The Computational Fluid Dynamics (CFD) toolbox for the turbulence model simulations is OpenFOAM (version 4.1), and the simulations were performed using the pimpleFoam solver, which is a transient solver for incompressible flow of Newtonian fluid by using the PIMPLE algorithm to solve the nonlinear governing Navier–Stokes equations and the additional equations from the turbulence approach. This algorithm is a combination of the Semi-Implicit Method for Pressure Linked Equations (SIMPLE) with the Pressure-Implicit Split Operator (PISO) algorithms. The combined algorithm is controlled by both inner and outer iterations, by implementing the pressure-correction with the SIMPLE and PISO approaches, respectively [23]. The PIMPLE algorithm provides good stability for large time steps where the maximum Courant number (Co) may frequently be above 1 or when the nature of the solution is inherently unstable. For all the studied cases, an adjustable time step has been considered such that the Courant number is always kept below 1 ($\mathrm{Co}\le 1$). All the obtained results correspond to the averaged values for at least four turbine revolutions after the simulations achieved the convergence, which happens once all residuals magnitude values are lower than $1\times {10}^{-2}$ for each time step (usually takes five revolutions). At that moment, no less than 5000 time steps are solved per one rotor revolution.

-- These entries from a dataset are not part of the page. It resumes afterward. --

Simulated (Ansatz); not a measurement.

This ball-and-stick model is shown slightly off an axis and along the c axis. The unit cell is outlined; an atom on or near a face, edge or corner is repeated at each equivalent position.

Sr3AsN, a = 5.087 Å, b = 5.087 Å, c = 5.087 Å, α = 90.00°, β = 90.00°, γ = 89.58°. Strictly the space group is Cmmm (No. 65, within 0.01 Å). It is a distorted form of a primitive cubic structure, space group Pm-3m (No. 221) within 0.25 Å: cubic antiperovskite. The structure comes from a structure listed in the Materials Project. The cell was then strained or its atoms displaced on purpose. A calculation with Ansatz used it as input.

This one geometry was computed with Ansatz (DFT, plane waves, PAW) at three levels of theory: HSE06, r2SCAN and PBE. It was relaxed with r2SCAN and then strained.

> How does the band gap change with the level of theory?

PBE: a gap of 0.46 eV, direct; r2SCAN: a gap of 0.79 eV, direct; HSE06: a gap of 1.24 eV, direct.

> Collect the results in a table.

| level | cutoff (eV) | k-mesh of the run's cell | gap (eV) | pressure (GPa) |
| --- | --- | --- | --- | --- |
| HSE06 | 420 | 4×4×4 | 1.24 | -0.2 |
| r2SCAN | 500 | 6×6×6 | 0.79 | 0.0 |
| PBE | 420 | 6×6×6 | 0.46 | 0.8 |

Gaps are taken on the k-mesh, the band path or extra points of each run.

3.2. Simulation Parameters: Validation Case

The test case chosen for validating and evaluating the performance of the implemented numerical model is based on the results of the torque and power provided by Sandia laboratories in [7]. The considered experimental activity implemented by Blackwell et al. in a low-speed wind tunnel test, using a conventional Savonius rotor with two blades which has a diameter $D_t$ of 0.9024 m and a height H of 1 m (see Figure 4). In

Table 2. Geometric parameters of the Savonius turbine used for validation.

Number of blades	2
$D_t$	0.9024 m
$D_p$	0.9064 m
H	1 m
d	0.5 m
s	2 mm
o	92.72 mm
Aspect ratio	1.11

together with Figure 4, relevant specifications of the mentioned turbine are shown. The results are presented in the form of power and torque coefficients ($C_P$ and $C_M$, respectively) as a function of the tip speed ratio TSR ($\lambda$).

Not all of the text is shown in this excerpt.